The big challenge is for next-generation embedded processors is to provide a significant performance boost for the same or lower power.
The Changing World
Technology is shaping and altering the world around us. Reality is being augmented and “virtual reality” is becoming the norm. Video is becoming more immersive, offering 3D effects and 4K resolution, with 8K on the horizon. Cars are a technology showcase that in a few years conceivably will take over the driving for us. Our ability to interact with technology through touch, speech, and gesture is increasing at exponential rates, and information exchange is accelerating from person to person and machine to machine.
Advances in technology are being enabled by the next-generation of embedded microprocessors that deliver levels of performance that were inconceivable just a few years ago. Increasingly, new designs are being developed with multiple processors to achieve the performance required. But this higher performance comes at the price of increased power consumption, which proves problematic for chip designers who have to increase the performance of their products but frequently must maintain the same or lower power budgets. Mobile products that are battery powered require longer battery life, and even products that are plugged in are subject to constraints on power to minimize heat and the developer’s desire to be green.

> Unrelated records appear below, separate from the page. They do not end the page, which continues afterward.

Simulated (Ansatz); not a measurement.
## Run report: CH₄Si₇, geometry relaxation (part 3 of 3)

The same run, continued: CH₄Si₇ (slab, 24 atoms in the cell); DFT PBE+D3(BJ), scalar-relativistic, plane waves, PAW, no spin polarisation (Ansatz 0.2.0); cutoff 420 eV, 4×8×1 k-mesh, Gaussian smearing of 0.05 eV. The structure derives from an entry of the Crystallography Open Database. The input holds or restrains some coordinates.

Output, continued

This power-performance paradox is made even more challenging because the typical approach to delivering more performance from a processor is to increase the transistor budget for the design, which increases both its power consumption and size. Many of the current processors implement superscalar or multithreading schemes to achieve higher performance. These architectures can deliver on total performance, but they lack performance efficiency (DMIPS/mW, DMIPS/mm2), so they use a lot more power. Also, because of their size, they are limited to only modest gains in maximum clock speeds versus the previous generation of processors that they replace. What is needed is a processor that delivers on total performance, can be clocked at GHz speeds, and uses power sparingly. It is a difficult task to design a small, efficient processor that offers enough performance for today plus headroom for future design growth.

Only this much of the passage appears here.